SO WHERE DID YOU FIRST APPLY THIS NEW APPROACH?

ST – It is ironic, but we started with the Barnett Play, which coincidentally had been developed mostly by George Mitchell, the father of fracking. Mitchell got his original land position in the Barnett from a fellow by the name of Jack Jackson. You can’t make this up! So here we were working on something, which in the first instance would be a valuable study with a positive societal impact, but which might also provide increased royalties to the Jackson School of Geosciences through increased production. It all made sense.

THE BEG SLOAN STUDY TAKES AN INTERDISCIPLINARY APPROACH. YOU HAVE ECONOMISTS, PHYSICISTS, GEOLOGISTS AND ENGINEERS ALL COLLABORATING. COMING FROM SUCH DIVERSE BACKGROUNDS, HOW DOES THAT WORK?

ST – Better now than it did five years ago, that’s for sure! The group is varied, not just in terms of our academic backgrounds. We are fortunate to have a diverse team in terms of gender, nation­ality, culture and education as well.

But from the technical side of things there were some challenges. In our very early meetings we’d sit around the table scratching our heads. Each discipline basically has its own language. Over time we saw how collaboration could work. Now it has evolved in the right way. For each new basin we study, our understanding of the geology, engi­neering and economics gets deeper and more robust and we have a much clearer understanding of our roles.

ON THAT POINT, AS YOU LEARN MORE FROM EACH NEW PLAY STUDIED, DOES IT INFORM YOU ABOUT GAPS IN UNDERSTANDING FROM PREVIOUSLY STUDIED PLAYS?

SI – Each basin has added to our under­standing and integration, such that now after our analysis of the Marcellus Play, we feel a strong need to take what we’ve learned there and reapply it to a second pass through the first three basins.

WHAT IS HAPPENING THAT REQUIRES THESE REVISIONS OF EACH PLAY SO SOON AFTER YOU COMPLETE A STUDY?

 Figure 2. A “base case” scenario illustrating aggregated expected production from the Barnett, Fayetteville and Haynesville shale plays (modified from Ikonnikova et al., 2015).

Figure 2. A “base case” scenario illustrating aggregated expected production from the Barnett, Fayetteville and Haynesville shale plays (modified from Ikonnikova et al., 2015).

SI – This is an incredibly dynamic sector. Technology and hydraulic fracturing practice are advancing rapidly and even more so in times of low prices. So, no sooner than one study has been finished, we find some of the approaches we applied in previous plays have alreadybecome too simplistic and are not suit­able given the newly emerged practices.

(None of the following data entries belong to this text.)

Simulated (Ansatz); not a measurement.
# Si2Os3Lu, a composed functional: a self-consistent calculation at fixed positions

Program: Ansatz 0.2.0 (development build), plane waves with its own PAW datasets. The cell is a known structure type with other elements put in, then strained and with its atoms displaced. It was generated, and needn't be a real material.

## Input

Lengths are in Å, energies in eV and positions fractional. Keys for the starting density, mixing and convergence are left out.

We have looked back at plays like the Barnett and found that technology and performance and development pace have evolved. When we go back to check our work, we see some variables have changed and others now become more prominent owing to economic and technological advances. For instance, in the older plays, like the Barnett, operators apply infill drilling; in newer, like Fayetteville, cluster drilling. Both affect the number of future locations, well economics and, ultimately, field production.

AND WHAT ABOUT THE DIFFERENCES IN EACH PLAY, GEOGRAPHICALLY, GEOLOGICALLY AND ECONOMICALLY?

SI – We have had mini crises each time we begin a new study because our usual approaches need refinement to fully describe the new play. But the more we work in different areas, the more impor­tant it becomes to take into account additional variables. Operating practices can vary. The geology itself can also be different, in terms of porosity and rock information. Once we figured out how to factor in all this new info, through statistical analysis, we were able to iden­tify the key drivers of production in each play. Making all those connections has been a true revelation to us. Suddenly we can see in great detail how all these factors connect.

SO WHY IS THIS INFORMATION USEFUL?

SI – The study offers a set of key param­eters and variables that should be consid­ered before any decision to drill. We are currently developing an online tool to show people what we do. This is not just about estimating one value or a simple figure for each well’s potential. The study is about more than just price. Never before has there been this much detail available to the burgeoning shale gas industry.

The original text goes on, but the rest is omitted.